KINGSTON — Former head of the defunct Eagle Group of Companies, Dr. Paul Chen Young, has accused the Financial Sector Adjustment Company (FINSAC) of abrogating its duty to protect locally owned businesses in the 1990s, resulting in the life insurance and banking institutions being sold out to overseas interests.
“The wholesale take-over of financial institutions by FINSAC was totally contrary to its mandate, its terms of reference and its exit strategy. As such, FINSAC abrogated its duty,” Dr. Chen-Young told the FINSAC Commission of Enquiry at the Jamaica Pegasus Hotel, New Kingston Thursday April 14.
The Commissioners, accountant Worrick Bogle and investment banker Charles Ross are looking into the 1990s financial meltdown and the role of the Government-created holding company, FINSAC, in disposing of the assets and debts it acquired during the period.
Dr. Chen-Young, an economist and investor who built the indigenous Eagle Group of Companies from scratch, was testifying via video conferencing from Vancouver, Canada. He has been living abroad since the 1990s, after a lawsuit was brought by two of his former companies which were acquired by FINSAC, and him being stripped of his assets, including personal assets.
He said that as the financial crisis became evident in 1996, the insurance companies met to address the problem. PriceWaterhouse was commissioned to undertake a study to determine the amount of funding needed for the life insurance companies to stay afloat. They came up with an estimated $20 billion. A team comprised of Dr. Chen-Young, Dr. Marshall Hall and Dennis Lalor was appointed to take the case to then Minister of Finance, Dr. Omar Davies.
The team met with Dr. Davis, he said, and the minister promised to consider assistance, and that each company should submit their financial projections for assessment.
“But, it proved to be a useless exercise, as all of the companies were eventually taken over by FINSAC and sold to overseas interests,” he said.
Dr. Chen-Young noted that, as stated in its first annual report, FINSAC was incorporated in 1996 with the specific mandate from the then Government, to resolve the problems of solvency and liquidity in the local financial sector.

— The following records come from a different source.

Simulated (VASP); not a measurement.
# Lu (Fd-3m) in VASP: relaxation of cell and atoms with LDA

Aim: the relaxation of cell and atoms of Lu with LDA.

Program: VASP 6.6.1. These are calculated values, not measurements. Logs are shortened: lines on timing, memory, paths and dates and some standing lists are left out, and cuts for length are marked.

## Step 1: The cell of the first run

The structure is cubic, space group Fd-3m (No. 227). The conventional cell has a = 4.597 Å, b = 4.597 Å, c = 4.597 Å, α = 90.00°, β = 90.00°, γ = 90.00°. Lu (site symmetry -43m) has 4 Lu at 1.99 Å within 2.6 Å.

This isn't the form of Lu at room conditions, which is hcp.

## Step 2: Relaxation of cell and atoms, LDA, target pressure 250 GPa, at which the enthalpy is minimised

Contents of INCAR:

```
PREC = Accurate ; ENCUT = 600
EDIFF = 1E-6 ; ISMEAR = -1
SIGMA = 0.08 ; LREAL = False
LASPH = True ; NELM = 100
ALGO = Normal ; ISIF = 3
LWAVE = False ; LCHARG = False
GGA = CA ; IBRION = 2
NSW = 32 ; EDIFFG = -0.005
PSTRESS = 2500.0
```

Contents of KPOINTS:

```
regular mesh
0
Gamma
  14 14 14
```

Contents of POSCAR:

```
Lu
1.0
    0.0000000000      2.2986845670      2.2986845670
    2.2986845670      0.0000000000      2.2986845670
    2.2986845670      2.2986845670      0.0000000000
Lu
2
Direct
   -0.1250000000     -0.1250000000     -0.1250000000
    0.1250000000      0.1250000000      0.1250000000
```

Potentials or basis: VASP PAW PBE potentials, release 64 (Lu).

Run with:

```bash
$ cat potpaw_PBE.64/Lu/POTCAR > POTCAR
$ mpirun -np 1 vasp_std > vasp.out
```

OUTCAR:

He read from FINSAC’s first annual report that its terms of reference were to assist troubled institutions to develop plans to return them to viability. These plans would have formed the basis for the conditions which FINSAC would attach to financial assistance. FINSAC would also, “monitor the implementation of such plans on a continuing basis, and evaluate their effectiveness in achieving their specific objective”.
FINSAC was expected to have an active life of about 5-7 years, providing support for companies on the basis of rehabilitation plans to be implemented over five years, and expected to be fully repaid by the end of the fifth year, assuming successful workouts of the problems, he added.
He said that FINSAC began by recruiting a team of investment bankers and forensic auditors. All the troubled financial entities met with the investment bankers, to discuss the type of financial assistance needed to restore viability. However, he said he had no knowledge of recommendations being made to the Minister of Finance, or what the substance of any such recommendations were but the team “disappeared from the scene” after a short while, and emphasis was switched to the work of forensic auditors.
Dr. Chen-Young suggested that the shift to focusing on forensic audits of the troubled companies, turned FINSAC away from its mandate and terms of reference and, instead of seeking to restructure the finances of the troubled financial institutions to allow them time to be rehabilitated, changed its focus to finding causes to prosecute the principals of the institutions.
He said that, over time, FINSAC took control and ownership of some 158 local companies and, eventually, sold off the entire troubled life insurance and domestic banking institutions to overseas interests.
Within a matter of months, Dr. Chen Young said, the ‘Jamaicanisation’ programme of the financial sector was wiped out, and entrepreneurs, who had successfully run financial institutions until the 1990s crisis, lost their businesses and were summarily discarded.
Dr. Chen Young said that FINSAC acted more like a “business broker”, simply engaged in a “fire sale” to sell off some of the most valuable national assets to overseas interests. He said that, in so doing, FINSAC “destroyed entrepreneurship and created hardships” for thousands of Jamaicans and, today, almost the entire banking and life insurance industries are totally owned and controlled by overseas companies.